Simple Sharding Logic

Sharding is the technique where you split static components across multiple domains so the browser can fetch more components in parallel? (Which browser? How many components per hostname? Ask browserscope.org)

So you have, say, image-a.png and image-b.png. You want to serve image-a from domain1.example.org and image-b.png from domain2.example.org

The thing is you don't want to randomize which image goes to which host in different page views. Otherwise you'll do like cnn.com where the same image (a 1x1 gif) is served from three different domains (in the same pageview even) causing three HTTP requests.

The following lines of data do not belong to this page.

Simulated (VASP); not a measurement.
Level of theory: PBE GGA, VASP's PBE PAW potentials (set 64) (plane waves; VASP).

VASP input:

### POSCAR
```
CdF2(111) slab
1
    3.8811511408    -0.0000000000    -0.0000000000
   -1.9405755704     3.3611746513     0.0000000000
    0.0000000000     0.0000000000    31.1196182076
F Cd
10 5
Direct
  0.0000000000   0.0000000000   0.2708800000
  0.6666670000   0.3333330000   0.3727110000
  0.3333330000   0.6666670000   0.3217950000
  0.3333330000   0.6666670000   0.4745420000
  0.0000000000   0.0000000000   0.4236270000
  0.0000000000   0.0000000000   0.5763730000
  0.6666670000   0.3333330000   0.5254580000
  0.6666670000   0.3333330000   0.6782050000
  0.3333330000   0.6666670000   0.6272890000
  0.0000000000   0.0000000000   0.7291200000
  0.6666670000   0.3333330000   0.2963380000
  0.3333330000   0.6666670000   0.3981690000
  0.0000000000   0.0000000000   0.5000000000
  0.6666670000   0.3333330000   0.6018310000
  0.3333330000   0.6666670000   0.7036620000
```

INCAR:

Here's a simple solution: use modulus to split components into buckets based on their URL (or path name).

Billy "Zoompf" Hoffman mentioned this as a simple strategy - if you want to split to two hostnames, take the length of the image path. If it divides by two - serve from host 2. Otherwise - host 1.

Same simple logic can apply for splitting into as many hostname buckets as you want. Need three buckets? % 3. Four buckets? % 4.

You can even do it per browser, for example if it's IE6, split to more buckets.

Here's the SSL (Simple Sharding Logic :) ) expressed in JavaScript:

function getBucket(url, numbuckets) {
  var number = url.length,
       group = number % numbuckets;
  return group;
}

If you think most of your paths will have same length, e.g. /images/top.png, /images/nav.png, /images/bot.png you can use some other number, e.g. the character code of the middle letter in the path.

var number = url.charCodeAt(parseInt(url.length/2));

Or the code of the letter in 1/4 of the path + the one in the middle + the on in 3/4 of the path. You get the point - all you need is a number that can be produced from the file path (or content or anything) and won't change from one page view to the next. You need stable file-to-hostname resolutions above all.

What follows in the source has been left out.